KEY POINTS:
A new poll has confirmed that John Howard is heading into this year's election at his lowest point in six years, losing his former rock-solid standing as preferred prime minister to Labor leader Kevin Rudd.
His Government is also bouncing on the ropes, with a Newspoll in The Australian supporting the finding by earlier polls that the Opposition is at present in a comfortable election-winning position.
Voters have turned against Howard in his two most pressing national security issues - the war in Iraq and the five-year incarceration of Australian terror suspect David Hicks in the American military prison at Guantanamo Bay in Cuba.
National security and the economy are the only two areas in which the Coalition commands a strong lead in voter opinion polling.
Howard has switched stance on Hicks, overturning the Government's previous lethargy and refusal to push Washington on the nature and timing of his trial that contrasted with the successful demands for the release of their nationals by other US allies such as the United Kingdom.
With anger mounting, Howard spoke yesterday with U.S. President George W. Bush, urging a speedy trial that would either clear Hicks - arrested as a Taleban fighter during the initial invasion of Afghanistan - or convict him and allow his transfer back to an Australian prison to serve out his sentence.
Howard said he had left Bush in no doubt that a fast and fair trial was an issue of great importance to Australians.
"His assurance was - and it was a very direct assurance - that he would again reinforce to the authorities in the US the need for the matter to be dealt with with all possible expedition," he said.
But Howard has continued to risk the wrath of voters by not only refusing to set a deadline for the withdrawal of Australian troops from Iraq, but on Monday announcing that up to 70 more military instructors would be sent to help train the Iraqi army.
They will join 30 trainers and more than 500 combat troops already deployed by Canberra in the war-torn country.
Yesterday's Newspoll said 68 per cent of voters now believed it had not been worth sending Australian troops to Iraq, and only 30 per cent agreed with Howard's view that they should remain "as long as necessary".
In sharp contrast to Government policy and, as yet another indicator of the growing unpopularity of the war, 45 per cent demanded Howard set an exit date, and 27 per cent wanted the diggers brought home immediately.
Labor has promised to withdraw the troops if it wins the election, but only after consultation with Washington.
The swing against Howard on Iraq mirrors a major shift towards Labor in voting intentions, shown earlier in a Sydney Morning Herald ACNielsen poll that both placed Rudd ahead as preferred prime minister and Labor in the lead in the two-party preferred vote that determines elections under Australia's preferential voting system.

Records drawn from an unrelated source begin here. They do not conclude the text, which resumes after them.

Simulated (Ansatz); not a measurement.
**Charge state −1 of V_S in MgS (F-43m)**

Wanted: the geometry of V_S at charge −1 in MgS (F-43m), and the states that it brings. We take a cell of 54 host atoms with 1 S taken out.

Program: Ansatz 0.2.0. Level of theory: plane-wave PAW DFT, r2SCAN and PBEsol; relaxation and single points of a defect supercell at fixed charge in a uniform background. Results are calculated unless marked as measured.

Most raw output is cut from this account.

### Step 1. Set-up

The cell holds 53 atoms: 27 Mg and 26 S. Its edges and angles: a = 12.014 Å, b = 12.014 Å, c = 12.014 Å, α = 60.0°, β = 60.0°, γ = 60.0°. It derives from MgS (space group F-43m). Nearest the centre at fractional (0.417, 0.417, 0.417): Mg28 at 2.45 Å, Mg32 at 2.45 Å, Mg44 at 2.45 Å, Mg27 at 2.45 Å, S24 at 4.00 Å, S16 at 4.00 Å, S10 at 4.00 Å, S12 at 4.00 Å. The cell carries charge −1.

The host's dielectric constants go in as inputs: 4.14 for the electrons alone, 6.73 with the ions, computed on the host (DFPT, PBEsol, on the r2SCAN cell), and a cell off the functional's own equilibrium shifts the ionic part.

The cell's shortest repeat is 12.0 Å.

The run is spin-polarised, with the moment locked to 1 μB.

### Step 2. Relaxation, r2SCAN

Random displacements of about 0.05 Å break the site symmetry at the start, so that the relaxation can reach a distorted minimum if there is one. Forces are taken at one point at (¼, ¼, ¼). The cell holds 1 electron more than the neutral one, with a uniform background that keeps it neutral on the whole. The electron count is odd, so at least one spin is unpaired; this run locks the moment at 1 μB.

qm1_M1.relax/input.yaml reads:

The latest Reuters' poll trends, which analyses Australia's three major opinion polls, said the Government was at its lowest election-year slump since 2001, trailing Labor by 13.4 points, with Howard slipping behind Rudd as preferred prime minister.
A Morgan poll also found that Labor was leading Howard by 55 per cent to 45 per cent in the prime minister's previously unshakeable Sydney seat of Bennelong, hit by an electoral redistribution that has weakened Liberal support.
Yesterday's Newspoll confirmed Howard's deepening nightmare.
It showed that 47 per cent of voters preferred Rudd as prime minister, opening a 10-point lead over Howard in the leadership stakes. Rudd's approval rating of 68 per cent was also well ahead of Howard's 44 per cent.
More voters, in fact, were dissatisfied rather than satisfied with the job Howard is doing.
The Government is in similar dire straits, with Labor leading the two-party preferred vote by an election-winning 54 per cent to 46 per cent.
But while all appears black for the Government, previous elections have shown Howard's skill in rising from an apparent electoral grave to hammer the Opposition at the polling booths.
History has also demonstrated the fragility of strong polling by new Opposition leaders early in an election year: both Mark Latham and Kim Beazley were thrown to Earth after initially soaring in public esteem.